How Fusion Works From the Inside: Bytecode Pushing

TL;DR

The remote node is running but has none of your code. Fusion ships it automatically:

Reads BEAM bytecode atoms to discover module dependencies
Recursively pushes them bottom-up to the remote node
Loads your code with :code.load_binary/3

No source code leaves your machine - only compiled bytecode. Part 3 of a 3-part series.

The Problem

Part 2 left us with a remote BEAM node connected to our local cluster. It’s running, but empty. It has Erlang/OTP and Elixir stdlib - nothing else.

You call:

Fusion.run(remote_node, MyApp.Worker, :process, [data])

MyApp.Worker doesn’t exist on the remote. Neither do its dependencies. Fusion needs to figure out what to ship and ship it - automatically.

The Public API

The entry point is thin. Fusion.run/5 delegates to TaskRunner:

defmodule Fusion do
  defdelegate run(node, module, function, args, opts \\ []), to: TaskRunner
  defdelegate run_fun(node, fun, opts \\ []), to: TaskRunner
end

TaskRunner.run/5 does two things: ensure the module is available on the remote, then call it.

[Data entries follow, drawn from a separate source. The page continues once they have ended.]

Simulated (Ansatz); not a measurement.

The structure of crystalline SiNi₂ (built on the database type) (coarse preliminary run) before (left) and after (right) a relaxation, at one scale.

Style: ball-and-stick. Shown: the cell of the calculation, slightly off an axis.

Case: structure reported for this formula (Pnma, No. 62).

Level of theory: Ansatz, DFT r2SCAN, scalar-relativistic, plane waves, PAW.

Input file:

def run(node, module, function, args, opts \\ []) do
  timeout = Keyword.get(opts, :timeout, 30_000)

  with :ok <- ensure_module_available(node, module) do
    call(node, module, function, args, timeout)
  end
end

All the interesting work happens in ensure_module_available/2.

Check Before Push

No point shipping code that’s already there. Fusion asks the remote node first:

defp ensure_module_with_deps(node, module, visited) do
  if MapSet.member?(visited, module) do
    :ok
  else
    visited = MapSet.put(visited, module)

    case :erpc.call(node, :code, :is_loaded, [module]) do
      {:file, _} -> :ok
      false ->
        with :ok <- push_dependencies(node, module, visited),
             :ok <- push_module_bytecode(node, module) do
          :ok
        end
    end
  end
end

:erpc.call/4 is the modern replacement for :rpc.call/4 (OTP 23+). Better error handling, proper timeouts.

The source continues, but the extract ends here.